Online retail stocks fall about 6%, in line with the broader market decline. Overstock.com takes a big hit, losing 25% of its value.

Wall Street loves Amazon.com Inc., but not enough to ignore the broad sell-off that hit U.S. stock markets on Friday.

Amazon, along with several other online retail-related stocks, sold off during the stock market downturn that began Friday, with Overstock.com Inc. taking the biggest hit, losing nearly 25% of its value.

However, several investment advisers with expertise in e-commerce say the steady growth in online shopping likely will prevent any long-term decline in the value of e-retail companies.
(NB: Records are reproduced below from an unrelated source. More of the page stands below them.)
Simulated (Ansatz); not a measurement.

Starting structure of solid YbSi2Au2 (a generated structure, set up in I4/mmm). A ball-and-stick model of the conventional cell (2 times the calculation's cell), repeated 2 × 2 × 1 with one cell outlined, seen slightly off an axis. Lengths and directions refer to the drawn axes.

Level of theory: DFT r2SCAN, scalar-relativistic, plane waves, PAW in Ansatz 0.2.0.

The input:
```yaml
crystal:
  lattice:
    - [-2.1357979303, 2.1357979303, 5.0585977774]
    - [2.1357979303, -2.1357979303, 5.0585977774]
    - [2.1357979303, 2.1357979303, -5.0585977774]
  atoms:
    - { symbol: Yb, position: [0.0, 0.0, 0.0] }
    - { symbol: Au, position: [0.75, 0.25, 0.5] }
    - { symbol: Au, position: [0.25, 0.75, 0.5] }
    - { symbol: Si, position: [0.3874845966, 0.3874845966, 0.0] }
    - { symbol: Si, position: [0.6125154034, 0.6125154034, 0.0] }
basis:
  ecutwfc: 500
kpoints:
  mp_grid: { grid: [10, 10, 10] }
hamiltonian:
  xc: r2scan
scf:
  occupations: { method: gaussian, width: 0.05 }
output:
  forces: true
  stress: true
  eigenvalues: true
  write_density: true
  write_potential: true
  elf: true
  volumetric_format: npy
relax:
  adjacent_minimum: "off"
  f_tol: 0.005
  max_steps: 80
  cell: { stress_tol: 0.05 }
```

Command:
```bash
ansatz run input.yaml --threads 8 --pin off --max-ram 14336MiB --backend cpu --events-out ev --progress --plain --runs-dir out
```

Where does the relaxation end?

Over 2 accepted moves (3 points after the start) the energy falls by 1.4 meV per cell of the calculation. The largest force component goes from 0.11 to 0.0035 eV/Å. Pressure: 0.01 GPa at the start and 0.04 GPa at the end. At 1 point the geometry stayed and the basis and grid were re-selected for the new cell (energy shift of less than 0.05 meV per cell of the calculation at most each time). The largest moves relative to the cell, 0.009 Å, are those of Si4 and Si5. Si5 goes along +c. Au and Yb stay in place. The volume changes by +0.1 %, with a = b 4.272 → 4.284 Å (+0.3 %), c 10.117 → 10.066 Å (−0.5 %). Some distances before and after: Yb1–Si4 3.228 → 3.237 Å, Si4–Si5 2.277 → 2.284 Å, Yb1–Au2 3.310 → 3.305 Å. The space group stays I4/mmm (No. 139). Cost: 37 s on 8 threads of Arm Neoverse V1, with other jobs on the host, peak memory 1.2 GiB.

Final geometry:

“On the broader e-commerce space, performance has been well above the overall market, so as investors look to take some profits on a pull-back, it’s not surprising to see a bit more volatility in this sector,” says Colin Sebastian, a senior equity research analyst at investment firm Robert W. Baird & Co. who covers Amazon and other e-commerce companies. “That said, on a longer-term basis, we would argue that e-commerce is still one of the attractive areas for investors given the positive secular growth tailwinds of online shopping. Amazon, Alibaba and Wayfair are a few of the companies taking a lot of market share, and eBay is now also exhibiting faster growth, so [there are] a lot of opportunities for investors.” Wayfair Inc., No. 16 in the Internet Retailer Top 500, is an online retailer of home furnishings. Alibaba Group Holding Ltd. is China’s leading e-commerce company.

Amazon, No. 1 in the Top 500, whose stock price soared by nearly 6% in after-hours trading Thursday after reporting a blockbuster fourth quarter, gave back virtually all of its gains by end of day Monday. That was especially notable because Amazon is one of the richest companies in the world by stock market value, with a market cap of about $678 billion.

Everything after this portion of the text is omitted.